Brendan Wong
A Queensland agency claims it is the first to successfully sell a residential property in Queensland using a reverse auction model.
NATGroup sold the Crestmead house last weekend after the owner agreed to go with a reverse auction, which saw the price of the property drop by $1,000 every weekday until it was sold or hit the reserve price.
The three-bedroom house eventually sold for $271,000, after the auction price started at $283,000.
NATGroup sales agent Claudia Escobar told Real Estate Business the reverse auction model was used to make the property stand out and generate interest in it.
“Everywhere, especially in Crestmead, we needed some sort of point of difference,” she said. “It’s something not everyone is doing.
“We had the phones ringing the whole time. The market is not one where we receive multiple offers, but we did. Everyone was keen because it was something different.”
Ms Escobar said it was the first property in Queensland to be sold via the unconventional method and also the first time NATGroup had utilised it.

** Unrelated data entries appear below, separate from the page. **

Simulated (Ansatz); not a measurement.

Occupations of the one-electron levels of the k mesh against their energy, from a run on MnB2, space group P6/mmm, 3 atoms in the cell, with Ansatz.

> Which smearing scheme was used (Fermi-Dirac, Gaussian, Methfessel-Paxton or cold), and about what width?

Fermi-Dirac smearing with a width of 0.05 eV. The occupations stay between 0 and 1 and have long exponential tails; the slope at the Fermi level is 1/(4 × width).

She said she had just listed another property that would be sold using a reverse auction model.
“We are definitely looking for more vendors who are willing, especially vendors who have been on the market for a long time,” she said.
However, Ms Escobar admitted the method was not something that worked for everyone.
“The vendor definitely has to be willing to meet the market first. It needs to be for someone who’s willing to take the risk," she explained.
“At the end of the day, our job is to get the best possible price at the quickest possible time.”
Last year, a NSW southern highlands commercial property failed to sell successfully via a reverse auction model after the vendor refused to go lower than $1.5 million.
Winner of the Auctioneer of the Year award at the recent Australian Real Estate Awards, Damien Cooley, who conducted the NSW auction, said while a reverse auction was a point of difference, a traditional auction far outweighed its advantages.
“All the advantages of creating a competitive environment and letting the competition bid to a level against each other, the emotion of that competition will far outweigh any advantage of getting somebody to put their hand up before somebody else," he told Real Estate Business.
“It’s not to say there isn’t a place for reverse auctions in the market, but I think you need to be very selective of which type of property you do that on. For what we did, I feel that traditional auctions are much better.”